ORLANDO, FLA. — A common fight occurring in many organizations today is between the chief financial officer (CFO) and chief information officer (CIO), each of whom wants the best for the organization -- but in very different ways. In an all-too-familiar scenario, the two often clash over technology investments. At this year's SAPPHIRE, SAP's annual user conference -- where the vendor repeatedly hammered home the theme of "clarity" -- a roundtable discussion for industry analysts and press attempted to deliver some of that clarity to the age-old conflict between CFO and CIO.
Panel members included:
- Erik Brynjolfsson, professor at the MIT Sloan School of Business;
- Abbe Mulders, CIO of Dow Corning; and
- Bill McDermott, president of Global Field Operations for SAP.

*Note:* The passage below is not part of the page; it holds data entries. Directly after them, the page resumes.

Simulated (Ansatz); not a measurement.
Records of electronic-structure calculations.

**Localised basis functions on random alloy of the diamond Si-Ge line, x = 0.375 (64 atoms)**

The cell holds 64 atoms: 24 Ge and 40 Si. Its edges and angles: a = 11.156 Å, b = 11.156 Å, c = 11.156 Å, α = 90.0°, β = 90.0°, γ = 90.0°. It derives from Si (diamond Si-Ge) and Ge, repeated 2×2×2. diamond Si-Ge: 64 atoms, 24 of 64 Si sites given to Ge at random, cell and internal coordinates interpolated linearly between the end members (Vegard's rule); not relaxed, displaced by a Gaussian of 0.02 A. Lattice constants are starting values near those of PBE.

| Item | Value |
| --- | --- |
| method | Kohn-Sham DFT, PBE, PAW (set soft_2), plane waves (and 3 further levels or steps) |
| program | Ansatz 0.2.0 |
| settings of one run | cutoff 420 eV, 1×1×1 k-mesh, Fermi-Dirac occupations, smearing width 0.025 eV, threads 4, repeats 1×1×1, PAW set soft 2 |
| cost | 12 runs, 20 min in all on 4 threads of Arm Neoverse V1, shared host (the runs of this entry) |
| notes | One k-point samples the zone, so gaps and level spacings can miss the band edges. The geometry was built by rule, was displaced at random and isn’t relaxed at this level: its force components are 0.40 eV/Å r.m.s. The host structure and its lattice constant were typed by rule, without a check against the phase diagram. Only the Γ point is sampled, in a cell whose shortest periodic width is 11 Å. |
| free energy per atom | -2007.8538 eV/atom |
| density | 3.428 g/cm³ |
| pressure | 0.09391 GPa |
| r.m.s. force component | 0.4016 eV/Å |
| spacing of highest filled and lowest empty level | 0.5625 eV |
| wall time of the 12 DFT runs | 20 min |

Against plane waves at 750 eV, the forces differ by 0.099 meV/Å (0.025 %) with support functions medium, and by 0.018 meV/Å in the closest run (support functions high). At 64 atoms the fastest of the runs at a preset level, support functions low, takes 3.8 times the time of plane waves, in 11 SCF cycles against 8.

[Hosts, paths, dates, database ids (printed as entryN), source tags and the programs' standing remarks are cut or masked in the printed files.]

[Editors' Note: For more of Christopher Musico's coverage from SAPPHIRE '09, see his earlier destinationCRM.com news stories here, and here, and his blogposts here and here.]
To set up the discussion, Brynjolfsson explained the nature of his recent research, examining the correlation between investments in technology and productivity/performance. For too long, he said, the underlying assumption was that companies were more productive because they of the technology they decided to purchase. However, by utilizing data shared by SAP regarding investments in enterprise resource planning and CRM initiatives, Brynjolfsson was able to determine that the decision to purchase does not correlate with productivity.
The typical ERP deployment takes approximately two years to go live, he said. According to his data, improvements in production typically wouldn't begin until after those two years, and massive improvements might take an additional four to five years.
The moral of the story, he said, is that mere investment in technology isn't the key -- actually going through with implementiation is what will drive productivity. "That then starts the virtuous cycle," he said. "As companies recognize they are realizing an increase in performance, they will buy more modules. Performance then correlates with investments."
Echoing the findings with actual business experience, Mulders said that her company decided to implement a single global instance of SAP across its 70 sites in 35 countries. "Once you get through the two-year post-implementation, the productivity really takes shape," she said. "Then we were able to increase our investments."
McDermott explained that companies should utilize technology to help drive strategy, especially in a down economy. "If you can't answer what the value is to your investment, then it's not relevant," he said. To that end, McDermott identified four business areas executives care about most:
- cash and liquidity;
- retaining customers;
- keeping top employee talent; and
- supply chain optimization.
The question was then raised as to why -- given the plethora of published academic reports and customer success stories -- there are still arguments about not investing in technology. "I'm not surprised it's still debated," Brynjolfsson said. "Lots of applications still fail.… Many companies want to compress the implementation cycle in the short term, which will hurt in the long term and perpetuate a vicious cycle."
The flaws in the process can be tied back to the role of the CIO in the company, McDermott said. "How many boardrooms have the CIO at the table when talking strategy?" he asked. "The companies that get it have the CIO there."
The panel also discussed how CFOs are generally looking to green-light investments with an immediate return on investment, while chief executive officers (CEOs) want a clear enterprise that works in harmony. Regardless of the established chain of command -- whether the CIO reports to the CEO or CFO -- at the end of the day, Mulder said, it's "the inherent duty of the CIO to build the relevant relationships with all of the executives at the company."
McDermott agreed. "The CIO has to talk business language, compose ideas, and [display] acumen around business outcomes," he said.